Some of the largest U.S. retail companies—Forever 21, Chick-fil-A, Hobby Lobby, H-E-B, JCPenney, and Whole Foods—were founded by leaders with strong religious beliefs that they consciously infused into the daily operations of their business and the business practices of their employees.
The retail chains with the most openly religious founders sometimes have equally religious mission statements and religious visions. Sometimes, however, you have to look closely to find evidence of religious values in action because most retail chains prefer to retain a secular and nonpartisan brand image. To take a strong stand on religion would be risk offending or alienating customers who embrace different religious values. That's a market-share limiting stance that most of the largest U.S. retail chains are not willing to take.

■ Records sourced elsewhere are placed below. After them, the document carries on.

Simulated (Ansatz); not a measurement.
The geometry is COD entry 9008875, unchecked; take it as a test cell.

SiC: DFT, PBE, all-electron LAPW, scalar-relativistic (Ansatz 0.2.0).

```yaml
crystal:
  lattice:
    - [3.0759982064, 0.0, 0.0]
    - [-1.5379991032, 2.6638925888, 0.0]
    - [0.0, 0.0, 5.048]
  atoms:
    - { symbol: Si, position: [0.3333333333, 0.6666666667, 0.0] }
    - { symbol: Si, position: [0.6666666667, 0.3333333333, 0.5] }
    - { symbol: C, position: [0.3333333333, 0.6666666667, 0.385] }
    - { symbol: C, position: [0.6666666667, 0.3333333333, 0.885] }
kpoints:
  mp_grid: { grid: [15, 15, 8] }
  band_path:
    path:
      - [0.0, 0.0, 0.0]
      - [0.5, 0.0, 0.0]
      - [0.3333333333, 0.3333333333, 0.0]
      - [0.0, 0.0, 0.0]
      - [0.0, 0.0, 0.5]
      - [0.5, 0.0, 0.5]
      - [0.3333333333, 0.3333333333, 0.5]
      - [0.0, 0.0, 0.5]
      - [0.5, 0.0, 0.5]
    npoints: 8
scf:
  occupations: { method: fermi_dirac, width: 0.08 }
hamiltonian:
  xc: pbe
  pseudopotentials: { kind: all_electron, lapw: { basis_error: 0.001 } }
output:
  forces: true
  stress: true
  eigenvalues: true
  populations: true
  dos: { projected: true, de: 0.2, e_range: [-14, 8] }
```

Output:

Chick-fil-A's Mission to Glorify God
Like Hobby Lobby, Chick-fil-A keeps the doors of its retail stores closed on Sundays for religious reasons. And like the leaders of almost every religious-based retail company, CEO Dan Cathy created controversy when he took a religious stand against a political issue. Cathy publicly denounced gay marriage on religious principles and created both a public relations and human resources firestorm.
H-E-B’s Religious Roots
When he was in charge and actively running the H-E-B grocery store chain he founded, the religious beliefs of Howard E.Butt could be seen in the policies of his retail stores which weren’t open on Sundays and didn’t sell alcohol. Even though those business practices changed almost 40 years ago, H-E-B is still considered to be a religious-based business primarily because it donates 5% of its pre-tax profits to charity.
The Hobby Lobby Mission to Honor the Lord
Hobby Lobby’s founder David Green openly and unapologetically leads his company based on his own Christian beliefs. The Hobby Lobby mission statement makes direct reference to Christian principles, and clearly intends to align all stakeholders with biblical principles. Green demonstrates his personal commitment to his Christian-based business by keeping his retail stores closed on Sundays. In 2012, Green also launched a Freedom of Religion based lawsuit against the U.S. government in protest over the requirement to provide insurance coverage for “emergency contraceptives,” which is against his religion.
Retail Unto Others As You Would Like JCPenney to Retail Unto You
The son of a minister, James Cash Penney believed strongly in the philosophy of The Golden Rule. So it's no wonder that one of his first retail jobs was as a clerk in a store with the same name—The Golden Rule. It was his belief in the Golden Rule philosophy that allowed Penney to flourish, and rise quickly from stock clerk to owner-partner in the same company.
By embracing the values of honesty and trust with both his employees and his customers, Penney built both loyalty and a good reputation, which he used as the platform to grow his own chain of namesake JCPenney branded retail stores. Today the JCPenney chain is not considered to be a religious-based company, but it still has a strong set of guiding principles that guide its employees to live and work with the spirit of The Golden Rule which so strongly guided the JCPenney founder.
Whole Foods Mission, Neither Conservative Nor Christian
Whole Foods founder John Mackey didn’t study retailing or business management in college. Instead, Mackey studied philosophy and religion at the University of Texas Austin. Where there are no specific religious references in the Whole Foods Company Mission Statement and Core Values, Mackey is reportedly a practicing Buddhist and the Whole Foods way of doing business is aligned with Buddhist beliefs.